Why Write A Trilogy?
April 14, 2015
April has become an exciting month for my latest WWII novel, ACROSS A WAR-TOSSED SEA. The paperback version is now available!
Also released this month is its British edition, published by Usborne and retitled to ACROSS ENEMY SEAS for English audiences. My British editors asked that I write a blog for their webpage, which prompts me to post it here as well. Usborne also created a new cover for their British edition of UNDER A WAR-TORN SKY, just as Hyperion/Disney did for our American edition. Please see below for the wonderful variety in the art department creations!
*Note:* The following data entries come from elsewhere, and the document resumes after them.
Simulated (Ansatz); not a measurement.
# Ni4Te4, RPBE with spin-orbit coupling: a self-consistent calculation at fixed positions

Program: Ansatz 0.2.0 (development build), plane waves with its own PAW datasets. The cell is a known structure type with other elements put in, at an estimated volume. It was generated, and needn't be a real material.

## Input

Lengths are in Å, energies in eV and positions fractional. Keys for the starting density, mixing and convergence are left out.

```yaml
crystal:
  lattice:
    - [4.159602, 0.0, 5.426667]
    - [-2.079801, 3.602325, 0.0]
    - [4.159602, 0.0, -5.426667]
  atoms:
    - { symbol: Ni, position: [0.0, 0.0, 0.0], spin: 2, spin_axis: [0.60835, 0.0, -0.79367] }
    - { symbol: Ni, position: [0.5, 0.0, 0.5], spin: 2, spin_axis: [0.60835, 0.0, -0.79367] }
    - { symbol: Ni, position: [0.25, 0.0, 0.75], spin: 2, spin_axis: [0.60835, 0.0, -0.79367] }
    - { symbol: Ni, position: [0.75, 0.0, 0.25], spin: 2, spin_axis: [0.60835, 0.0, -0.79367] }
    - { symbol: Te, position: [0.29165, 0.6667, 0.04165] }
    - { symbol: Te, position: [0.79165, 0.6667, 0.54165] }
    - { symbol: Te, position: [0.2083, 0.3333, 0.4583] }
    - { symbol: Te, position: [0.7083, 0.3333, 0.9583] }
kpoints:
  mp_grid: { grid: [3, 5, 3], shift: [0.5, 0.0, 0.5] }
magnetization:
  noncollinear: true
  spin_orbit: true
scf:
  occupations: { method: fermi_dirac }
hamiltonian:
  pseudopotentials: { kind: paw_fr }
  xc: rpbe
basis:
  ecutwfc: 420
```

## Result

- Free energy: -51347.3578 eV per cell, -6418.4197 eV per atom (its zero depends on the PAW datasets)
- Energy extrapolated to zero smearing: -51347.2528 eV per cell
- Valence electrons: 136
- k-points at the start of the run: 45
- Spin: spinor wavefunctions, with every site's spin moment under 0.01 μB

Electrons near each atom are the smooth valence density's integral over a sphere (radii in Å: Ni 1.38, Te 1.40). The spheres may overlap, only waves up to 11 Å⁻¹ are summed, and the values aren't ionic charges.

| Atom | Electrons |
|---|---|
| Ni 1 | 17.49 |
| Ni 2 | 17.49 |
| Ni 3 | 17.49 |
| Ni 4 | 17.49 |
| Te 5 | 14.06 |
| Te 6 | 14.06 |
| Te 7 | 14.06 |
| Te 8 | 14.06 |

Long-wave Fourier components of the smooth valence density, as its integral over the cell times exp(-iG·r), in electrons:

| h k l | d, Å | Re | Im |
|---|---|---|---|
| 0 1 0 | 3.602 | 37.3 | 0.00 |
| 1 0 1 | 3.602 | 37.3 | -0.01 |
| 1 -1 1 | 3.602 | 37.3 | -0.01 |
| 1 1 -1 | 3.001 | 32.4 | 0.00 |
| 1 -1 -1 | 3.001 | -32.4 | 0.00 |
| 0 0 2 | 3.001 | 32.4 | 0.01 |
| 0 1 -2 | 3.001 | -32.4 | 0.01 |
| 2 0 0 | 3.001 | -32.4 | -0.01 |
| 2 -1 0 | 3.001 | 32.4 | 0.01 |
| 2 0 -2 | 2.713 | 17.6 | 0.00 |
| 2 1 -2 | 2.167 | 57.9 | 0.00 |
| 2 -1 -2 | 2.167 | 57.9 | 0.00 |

HOW MY WWII “TRILOGY” CAME TO BE
One of my greatest delights as an author has been the hunger of UNDER A WAR-TORN SKY’s readers to know more—what happens next to Henry, Pierre, Madame Gaulloise, Claudette, and Patsy. Readers ask with such urgency and obvious affection for the characters!
Its first companion novel, A TROUBLED PEACE, follows Henry to post-war France in answer to readers really really really wanting him to marry Patsy. I was so pleased that even 8th grade boys seemed so worried about this! As a Mom, my gut response was NO! They’re too young! Ha ha. But I needed better reasoning than that for this sequel. Knowing soldiers’ emotional struggles following war, I decided Henry needed to deal with some internal demons before he was ready to get engaged—no matter how much he and Patsy loved one another. Henry suffers PTSD and is haunted by worries over Pierre’s fate, and so goes on a quest to find the little boy who had saved his life. What Henry finds in post-war France is horrifying and makes his search for Pierre even more urgent.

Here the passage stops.